Controller architecture
High Level Overview
Physical layout and operating model
Legend:
- Yellow box: namespace
- Rounded box: processes
- Rectangle: CR instances
flowchart LR
subgraph hypershift
cluster-operator([HyperShift Operator])
end
subgraph user-clusters
HostedClusterA
NodePoolA
end
subgraph cluster-a
control-plane-operator([Control Plane Operator])
capi-manager([CAPI Manager])
capi-provider([CAPI Provider])
HostedControlPlane
ExternalInfraCluster
cp-components([Control Plane Components])
capi-cluster[CAPICluster]
capi-machine-template[CAPIInfrastructureMachineTemplate]

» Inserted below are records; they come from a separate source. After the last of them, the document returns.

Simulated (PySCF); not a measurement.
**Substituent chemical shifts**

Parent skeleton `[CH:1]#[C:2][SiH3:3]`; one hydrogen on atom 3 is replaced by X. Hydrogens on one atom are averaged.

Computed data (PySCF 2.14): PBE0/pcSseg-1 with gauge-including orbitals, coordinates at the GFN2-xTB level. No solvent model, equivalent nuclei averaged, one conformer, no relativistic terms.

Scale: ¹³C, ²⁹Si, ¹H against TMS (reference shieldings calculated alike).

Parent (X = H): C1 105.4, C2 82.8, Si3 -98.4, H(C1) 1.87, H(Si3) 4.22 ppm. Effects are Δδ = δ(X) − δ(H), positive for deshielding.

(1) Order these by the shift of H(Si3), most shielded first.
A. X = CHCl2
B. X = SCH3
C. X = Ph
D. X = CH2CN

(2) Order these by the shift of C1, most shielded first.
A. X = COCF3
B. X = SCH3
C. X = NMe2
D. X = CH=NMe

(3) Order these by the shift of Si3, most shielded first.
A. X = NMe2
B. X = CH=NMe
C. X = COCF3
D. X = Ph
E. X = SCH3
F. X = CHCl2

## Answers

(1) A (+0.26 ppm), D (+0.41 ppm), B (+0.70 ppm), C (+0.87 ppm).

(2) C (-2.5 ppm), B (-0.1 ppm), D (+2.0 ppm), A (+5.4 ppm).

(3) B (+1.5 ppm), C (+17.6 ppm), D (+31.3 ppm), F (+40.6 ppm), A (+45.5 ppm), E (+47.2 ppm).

capi-machineset[CAPI MachineSet]
capi-machine[CAPI Machine]
capi-provider-machine[CAPIInfrastructureMachine]
end
cluster-operator-->|reconciles|HostedClusterA
cluster-operator-->|operates|control-plane-operator
cluster-operator-->|operates|capi-manager
cluster-operator-->|operates|capi-provider
cluster-operator-->|creates|HostedControlPlane
cluster-operator-->|creates|capi-cluster
cluster-operator-->|creates|ExternalInfraCluster
cluster-operator-->|reconciles|NodePoolA
cluster-operator-->|creates|capi-machine-template
cluster-operator-->|creates|capi-machineset
control-plane-operator-->|operates|cp-components
control-plane-operator-->|reconciles|HostedControlPlane
capi-manager-->|reconciles|capi-cluster
capi-manager-->|reconciles|capi-machineset
capi-manager-->|creates|capi-machine
capi-provider-->|reconciles|capi-machine
capi-provider-->|creates|capi-provider-machine
TODO:
1. How do we (or should we) represent an input/output or "consumes" relationship (e.g. the hypershift operator creates and syncs machine templates, and the CAPI provider reads the template, but nothing actively watches templates and does work in reaction to them directly)
Major Components
HyperShift Operator
The HyperShift Operator is a singleton within the management cluster that manages the lifecycle of hosted clusters represented by HostedCluster
resources.
A single version of the the HyperShift Operator knows how to manage multiple hosted OCP versions.
The HyperShift Operator is responsible for:
- Processing
HostedCluster
and NodePool
resources and managing Control Plane Operator and Cluster API (CAPI) deployments which do the actual work of installing a control plane.
- Managing the lifecycle of the hosted cluster by handling rollouts of new Control Plane Operator and CAPI deployments based on version changes to
HostedCluster
and NodePool
resources.
- Aggregating and surfacing information about clusters.
HostedCluster Controller
graph TD
hosted-cluster-controller[HostedCluster Controller] --> reconcile([Reconcile HostedCluster])
reconcile --> is-deleted{{Deleted?}}
is-deleted -->|Yes| teardown([Teardown])
is-deleted -->|No| sync([Sync])
teardown -->teardown-complete{{Teardown complete?}}
teardown-complete -->|Yes| return
teardown-complete -->|No| reconcile
sync --> create-namespace([Create Namespace])
create-namespace --> deploy-cp-operator([Deploy Control Plane Operator])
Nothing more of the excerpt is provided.